In a split second, I thought, “I should partner with someone else.” But we had already made that critical eye contact. The deal was sealed. And looking around, I saw everyone else had a dance partner. Like it or not, I was paired with Jessica. I hoped I didn’t snap her in half.
The facilitator Karen told us to introduce ourselves using just our back body.
Jessica radiated sweetness, like a smiling sprite. She probably wasn’t the least bit concerned that the top of her head barely made it to my shoulder, but I was. I planned on a light touch. Maybe I’d even hold back a bit.
We turned and stood back to back, and I was surprised. In that first instant of touch, it was clear that the match could not have been better. We were a perfect fit; two puzzle pieces coming together. Each curvature in her back was matched by an opposite curve in my back body. That meant her head had a perfect nest in the small curve of my neck to rest. It also meant that my butt nestled quite comfortably into the small of her back.
I hung out with my butt in Jessica’s back and was quite happy with it, thank you very much. And by her relaxed, synchronized breathing, I’d say Jessica was right there with me.
What my mind had judged as wrong couldn’t have been more right. The mind thinks it knows best. Its job is to judge. To analyze. To weigh, consider, and to compute. But mind is never, ever, a substitute for the actual experience.
Never.
Ever.
The mind maps out the territory, but the body experiences the terrain first hand. Trust the experience over the map and there would be less fear and more enjoyment.
In the book On Becoming a Person, Carl Rogers, an influential American psychologist and one of the founders of the Humanistic approach to psychology, wrote:
Experience is, for me, the highest authority. The touchstone of validity is my own experience. No other person's ideas, and none of my own ideas, are as authoritative as my experience. It is to experience that I must return again and again, to discover a closer approximation to truth as it is in the process of becoming in me.

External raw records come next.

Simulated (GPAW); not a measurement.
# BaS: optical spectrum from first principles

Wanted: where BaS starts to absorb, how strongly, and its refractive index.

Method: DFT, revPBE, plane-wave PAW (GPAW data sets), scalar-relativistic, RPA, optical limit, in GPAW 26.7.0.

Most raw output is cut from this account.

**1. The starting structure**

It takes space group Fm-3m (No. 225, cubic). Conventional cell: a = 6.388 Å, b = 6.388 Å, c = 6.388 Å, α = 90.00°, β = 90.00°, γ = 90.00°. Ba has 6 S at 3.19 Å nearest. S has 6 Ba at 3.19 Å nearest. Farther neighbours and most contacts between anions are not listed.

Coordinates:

What decision are you mind-wrestling with today? You can throw the argument onto the mat, twirl it over and over, look at it this way and that, and you will never know the truth of it through thoughts alone.
When your butt is up against the wall (or, in my case, up against Jessica), you’ve got to dive in and live the experience to know it. Live the questions. Experience the sensations. Harvest what comes. There’s just no amount of thinking that can give you your own hard-earned truth.